The Documentation Bottleneck
Every engineering team knows the pain. The CAD model is finished, the design review is done, and then someone in technical publications has to produce the service manual, the assembly instructions, the training material, and the sales brochure.
The usual approach? Export screenshots from CAD, paste them into a Word document or InDesign, draw red arrows and callout boxes by hand, and pray the design doesn’t change. When it does — and it always does — someone starts over from scratch.
SOLIDWORKS Composer exists to break that cycle. It is not a CAD tool. It is a technical communication tool purpose-built to turn 3D CAD data into the documentation your customers, service teams, and factory floor actually use.
What SOLIDWORKS Composer Actually Does
At its core, Composer takes your existing CAD assemblies and lets you create:
- Exploded views — Show exactly how parts come apart and go together, with callouts and BOM balloons that update automatically when the model changes.
- Step-by-step procedural animations — Walk through assembly, disassembly, installation, or service sequences. Each step can have its own view, labels, and timing.
- Interactive 3D content — Export to 3D PDF or HTML5 so end users can rotate, zoom, and step through the procedure on any device.
- Technical illustrations — 2D vector output in line art, shaded, or technical-illustration style — the kind of clean, published-looking drawings that belong in a printed manual.
- BOM and callout balloons — Linked directly to the model geometry. When the CAD changes, the BOM updates too.
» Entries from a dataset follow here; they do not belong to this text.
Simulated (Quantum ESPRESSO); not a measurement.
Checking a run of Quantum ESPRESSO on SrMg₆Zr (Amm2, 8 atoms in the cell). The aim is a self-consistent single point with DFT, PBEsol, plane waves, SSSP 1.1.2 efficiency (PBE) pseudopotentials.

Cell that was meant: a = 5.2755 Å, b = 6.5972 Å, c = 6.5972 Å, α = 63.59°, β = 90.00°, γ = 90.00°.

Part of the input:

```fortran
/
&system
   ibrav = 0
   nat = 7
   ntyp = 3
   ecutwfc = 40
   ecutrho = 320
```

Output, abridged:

Because Composer uses a lightweight file format (.smg) that stays linked to the source CAD, you don’t start over when the design revs up. You import the updated geometry, and your views, animations, and annotations carry forward.
The Composer Family: Three Products, One Workflow
SOLIDWORKS Composer is the authoring tool, but it’s part of a wider family.
SOLIDWORKS Composer (The Author)
This is where the documentation gets built. One seat per technical writer, training specialist, or publications engineer. This is the only product in the family that can author illustrations, animations, and interactive content from scratch.
SOLIDWORKS Composer Sync (The Automator)
A headless batch-rebuild engine. When your customer has hundreds of SKUs and the CAD changes every release cycle, Sync automatically re-imports the updated geometry and regenerates all outputs — overnight, as a scheduled job, or triggered by a PDM workflow. Sync does not replace Composer. It complements it. You need Composer to author the files first.
Best for OEMs, capital equipment manufacturers, and any company whose documentation volume makes manual updates painful.
SOLIDWORKS Composer Player Pro (The Consumer’s Upgrade)
The free Composer Player lets anyone open an .smg file and play animations. Player Pro adds measurement tools, 2D output (print/export), markups, cross-sections, and BOM inspection. Buy this for the downstream team — service technicians who need to check clearances, training managers producing handouts, or sales engineers doing interactive walkthroughs.
Quick Decision Rules
- Creates the documentation → Composer
- Consumes it and needs to measure/print → Player Pro
- Consumes it and only needs to view → Free Composer Player (no cost)
- CAD changes often and illustrations must follow → Composer + Composer Sync
Real-World Use Cases
1. Capital Equipment & Industrial Machinery
Your customer ships a machine with a 200-page installation manual. Today they build it from CAD screenshots and InDesign. When a bolt pattern changes in revision B, someone has to hunt down 40 screenshots and re-take them. With Composer, you update the model once and all linked views regenerate. Installation manuals, spare-parts catalogs, and service procedures stay in sync automatically.
2. Automotive Aftermarket & Tier 1/2 Suppliers
Assembly instructions for sub-systems — wiring harnesses, brake assemblies, HVAC modules — need to be clear enough that a technician on the line can follow them in under 30 seconds. Composer’s step-by-step animation mode is purpose-built for this. Output to HTML5 and the instructions run on a tablet or phone on the shop floor.
3. Consumer Products
Furniture, fitness equipment, electronics — anything with a “some assembly required” label. An interactive 3D PDF or animated GIF embedded in a QR code on the box reduces support calls and returns. Composer can output to SVG, MP4, or interactive HTML in minutes.
4. Training & Sales
Sales engineers can send a 3D PDF or link to interactive HTML that lets a prospect explore the product themselves — explode it, rotate it, hide components. No CAD license needed on the recipient’s side. Training teams build competency models: “Step 1: Remove cover. Step 2: Locate the filter. Step 3: Rotate 90° counterclockwise.”
Who Should NOT Buy SOLIDWORKS Composer
- Teams that only need photorealistic renderings — That’s SOLIDWORKS Visualize. Composer is for technical/schematic illustration, not marketing renders.
- Single-product shops with stable designs — If you produce one manual a year and the design barely changes, the ROI on automation is thin. Stick with your current workflow.
- Companies without a dedicated publications person — Composer has a learning curve. It pays off when someone owns the documentation process. An engineer doing it “in their spare time” is better off with SOLIDWORKS drawings and native 2D exports.
Bottom Line
SOLIDWORKS Composer is the answer to the question: “Why are we still building service manuals from hand-drawn screenshots?”
If your customer produces assembly instructions, service manuals, training material, installation guides, or spare-parts catalogs — and their CAD models change more than once a year — Composer is a tool that pays for itself in the first major revision cycle.